Vincent van Gogh (Dutch (worked in France), 1853–1890)
73 x 91.7 cm (28 3/4 x 36 1/8 in.)
Medium or Technique
Oil on canvas
Sidney and Esther Rabb Gallery (Gallery 255)
In June 1889, shortly after his arrival at an asylum in the southern French town of Saint-Rémy, van Gogh painted a riotous study of a flowering hillside. He sent a pen-and-ink copy of the painting to his brother in early July. Months later, in October, the artist found himself without fresh canvas on which to paint and decided to sacrifice the study of wild vegetation to paint this view of the mountainous ravine near the asylum. Recent collaborative research by conservators and curators has revealed the presence of the lost painting beneath the Boston canvas. For more on this discovery, see: http://www.mfa.org/dynamic/sub/ctr_link_url_5023.pdf.
January, 1890, sent by the artist to his brother, Theo van Gogh (b. 1857 - d. 1891), Paris [see note 1]; 1890, possibly exchanged by Theo van Gogh with Paul Gauguin (b. 1848 - d. 1903), Paris [see note 2]. By 1901, Amedée Schuffenecker (b. 1854 - d. 1936), Paris [see note 3]; probably sold by Schuffenecker to Philippe Alexandre Berthier, Prince de Wagram (b. 1883 - d. 1918), Paris; between 1909 and 1912, sold by Wagram to the Galerie Barbazanges, Paris [see note 4]. By 1918, Jorgen Breder Stang (b. 1874 - d. 1950), Oslo [see note 5]; by 1928, consigned by Stang to Galerie Thannhauser, Lucerne and Berlin [see note 6]; 1929, sold by Thannhauser to Keith McLeod, Boston [see note 7]; 1952, bequest of Keith McLeod to the MFA. (Accession Date: October 16, 1952)
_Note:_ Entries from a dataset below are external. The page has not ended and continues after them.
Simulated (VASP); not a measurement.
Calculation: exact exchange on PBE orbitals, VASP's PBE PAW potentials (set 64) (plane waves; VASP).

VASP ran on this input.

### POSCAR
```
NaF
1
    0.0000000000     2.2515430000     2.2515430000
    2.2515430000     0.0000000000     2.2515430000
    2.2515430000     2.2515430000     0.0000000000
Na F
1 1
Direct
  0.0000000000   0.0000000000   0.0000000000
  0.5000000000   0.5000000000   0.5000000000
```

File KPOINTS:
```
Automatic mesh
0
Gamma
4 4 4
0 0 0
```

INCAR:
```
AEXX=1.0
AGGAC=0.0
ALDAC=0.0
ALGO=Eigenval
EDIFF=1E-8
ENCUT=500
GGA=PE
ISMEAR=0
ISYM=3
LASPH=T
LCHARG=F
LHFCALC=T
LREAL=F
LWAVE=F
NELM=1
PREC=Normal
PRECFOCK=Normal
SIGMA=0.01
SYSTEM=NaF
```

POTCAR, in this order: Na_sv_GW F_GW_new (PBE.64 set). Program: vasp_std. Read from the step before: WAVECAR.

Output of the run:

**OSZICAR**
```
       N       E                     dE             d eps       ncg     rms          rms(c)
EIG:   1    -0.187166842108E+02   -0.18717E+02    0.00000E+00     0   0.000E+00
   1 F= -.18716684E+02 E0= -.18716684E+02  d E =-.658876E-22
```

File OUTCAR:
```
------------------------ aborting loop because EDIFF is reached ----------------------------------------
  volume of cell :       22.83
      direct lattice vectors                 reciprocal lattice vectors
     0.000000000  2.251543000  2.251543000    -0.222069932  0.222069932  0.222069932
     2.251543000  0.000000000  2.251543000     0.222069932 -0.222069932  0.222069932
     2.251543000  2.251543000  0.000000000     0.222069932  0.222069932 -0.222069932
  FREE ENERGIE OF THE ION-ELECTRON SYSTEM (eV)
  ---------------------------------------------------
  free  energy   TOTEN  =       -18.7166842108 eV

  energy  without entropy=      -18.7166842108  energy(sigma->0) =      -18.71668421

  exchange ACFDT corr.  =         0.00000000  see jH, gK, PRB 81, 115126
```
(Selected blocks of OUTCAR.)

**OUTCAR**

 The MFA painting has been identified with the canvas of the "Ravine...the study" sent by the artist to his brother in January of 1890 (letter 834, January 3, 1890). It was included in the sixth exhibition of the Société des Artistes Indépendants, March 20 - April 27, 1890. A closely-related composition, now at the Kröller-Müller Museum, Otterlo, remained in the artist's possession at that time.
 After admiring the work at the Paris exhibition, Gauguin wrote to the artist, proposing an exchange for "the mountain landscape" and including a sketch of the Ravine (letter 859, March 20, 1890). It may be the "landscape in a mauve tonality" that Ambroise Vollard described as hanging over Gauguin's bed; see his Recollections of a Picture Dealer, trans. V. M. MacDonald (Mineola, NY, 1936; 2002), p. 174.
 Amédée Schuffenecker lent this painting to the exhibition “Vincent van Gogh,” Gallery Bernheim-Jeune (Paris, March 15-31, 1901). See Teio Meedendorp, "The Schuffenecker Brothers and the Prince of Wagram," in The paintings of Vincent van Gogh in the collection of the Kröller-Müller Museum (Otterlo, 1998), p. 418, n. 4.
 The Prince de Wagram lent the painting to“Quelques oeuvres de Vincent van Gogh” (Galerie Druet, Paris January 6 – 18, 1909), cat. no. 48. Between 1909 and 1912, he divested himself of his Van Gogh paintings. On the sale to Galerie Barbazanges, see Meedendorp 1998 (as above, n. 3), p. 419, n. 19.
 Stang lent the picture to the exhibition "Den Franske Utstilling" (I Kunstnerforbundet, Oslo, January-February, 1918), cat. no. 102. The painting was exhibited, presumably by Stang, at the Leicester Galleries, November - December 1926, cat. no. 24. By January 1929, when the dealer Jacques Seligmann visited the Stang collection, the Van Gogh ("Paysage de Provence") was listed as being in his possession but "chez Tannhauser."
 A letter from Gilbert E. Fuller (signature illegible; author confirmed with the kind assistance of Monique Hageman) to Keith McLeod (August 26, 1928) in the MFA curatorial file discusses the Ravine, then with Thannhauser. He notes it had been brought from Lucerne.
 McLeod lent the painting to the "First Loan Exhibition" at the Museum of Modern Art, New York, November 8 - December 7, 1929, cat. no. 84.